Demostraion of supervised edge detection. (a) and (c) come from [14], while (b) and (d) from [30]. (a) and (b) are original images contain certain targets, which are mouse and toy respectively. And (c) and (d) are the predicted edge of targets. In (c) the mouse edge result is suggested effectively by Boosted Edge Learning (BEL) in [14]. While interested in toy edge, a specified learning setting can also lead successful result as shown in (b) and (d)[30].
Edge detection techniques have experienced a rapid development these years. The early approaches provide many easy and efficient result [6, 39]. After that some sophisticated features such as Histograms of Oriented Gradients (HOG) [13], Harr-like [50] and integral channel features [15] are developed to improve accuracy. Recently, learning strategy is introduced and sigificant improvements are achieved [14, 53]. From the research line we can find that Boosting Edge Learning [14], which builds probabilistic boosting tree as an edge classifier for patches, is the most successful framework.

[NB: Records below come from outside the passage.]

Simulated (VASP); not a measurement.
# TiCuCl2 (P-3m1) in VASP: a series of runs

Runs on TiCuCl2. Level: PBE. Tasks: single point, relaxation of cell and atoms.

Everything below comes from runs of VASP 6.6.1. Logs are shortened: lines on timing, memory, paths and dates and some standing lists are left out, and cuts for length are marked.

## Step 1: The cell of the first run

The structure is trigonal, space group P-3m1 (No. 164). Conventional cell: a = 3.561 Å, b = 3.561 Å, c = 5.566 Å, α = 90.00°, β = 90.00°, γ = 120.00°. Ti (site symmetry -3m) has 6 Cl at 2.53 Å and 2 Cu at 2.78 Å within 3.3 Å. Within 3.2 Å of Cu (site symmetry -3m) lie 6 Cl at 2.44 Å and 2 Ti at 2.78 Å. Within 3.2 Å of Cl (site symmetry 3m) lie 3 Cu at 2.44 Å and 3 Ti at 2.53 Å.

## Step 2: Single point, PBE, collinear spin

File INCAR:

In order to take global information into account and boost accuracy, a highly efficient contour detector named gPb is proposed [1]. In gPb, spectral clustering [32] is introduced to modeling global information and gPb beats all the previous methods. However, high computational complexity of gPb makes it hard for real-time detection. Except for spectral clustering, learning the structure of the edges directly is also a straightforward way to capture structure information. In this direction, there are two successful methods proposed recently: Structured Forests [16] and Sketch Tokens [26], both of which benefit from structured learning and integral channel features. In [16], an inner-trained intermediate mapping is combined with Structured Forests to make fine prediction for the masks of each pixel. On the contrary, in [26] the masks, called Sketch Tokens, are trained beforehand, and by utilizing the Sketch Token label for each patch a random forest model is used to predict masks. These two methods are both highly effective and efficient in edge detection. Furthermore, in [26], Sketch Token also shows outstanding object detection results. Recently, some deep learning based edge detection has emerged [3, 43]. Deep models usually reach good performance, but it will suffer from high computation cost and model volume, making it hard to be applied in a broad application areas.
In this paper, we introduce Sketch Tokens to crack detection problem, because the pre-trained mid-level features are more stable and understandable. And also the fixed mid-level features dictionary can make the subsequent crack indentification convenient and efficient.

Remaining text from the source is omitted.